There’s a thread underway on Slashdot right now involving a slightly arcane issue in which the Comprehensive Perl Archive Network (CPAN) is receiving 20-30 HTTP requests per second…from IP addresses owned by Microsoft. If this makes no sense to you, let it ride; it’s not important for the point I’m making. CPAN’s servers are so tied up honoring all those requests that they’re mostly inaccessible. The Slashdot discussion focuses on the question of whether Microsoft is doing this deliberately, or whether the torrent of requests is a side-effect of something else they’re doing. (A third possibility, that Microsoft’s servers have been badly hacked by DDOS bots, is possible but seems unlikely to me.) The question cooks down to whether all the action from Microsoft’s subnet is due to malice or incompetence.
A chap on Slashdot named Lloyd Bryant pretty much nailed it: “Sufficiently advanced incompetence is indistinguishable from malice. See Government, US.”
Hoo-boy. Somebody please give that man the Nobel Prize.
> “Sufficiently advanced incompetence is indistinguishable from malice. See Government, US.”
That’s funny! Not entirely true, but if there weren’t something to it then it wouldn’t resonate so well.

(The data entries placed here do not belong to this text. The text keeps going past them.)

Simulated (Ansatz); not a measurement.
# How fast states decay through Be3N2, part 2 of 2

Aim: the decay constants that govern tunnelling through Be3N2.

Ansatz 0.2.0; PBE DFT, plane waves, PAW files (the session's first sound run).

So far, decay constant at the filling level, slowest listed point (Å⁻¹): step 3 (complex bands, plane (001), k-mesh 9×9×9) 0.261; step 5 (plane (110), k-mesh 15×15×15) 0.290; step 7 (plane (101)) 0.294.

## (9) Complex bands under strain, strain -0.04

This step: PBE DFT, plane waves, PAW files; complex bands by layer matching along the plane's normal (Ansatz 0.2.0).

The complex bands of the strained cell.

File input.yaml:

The real problem here is the mix of incompetence and lack of caring enough to make stopping the bad behavior a priority. How hard should it be for MS to block traffic from their bots to CPAN until they’ve found and fixed the problem?
Would think that Hanlon’s Razor (http://en.wikipedia.org/wiki/Hanlon%27s_razor) applies here, too.
“Never ascribe to malice that which is adequately explained by incompetence.”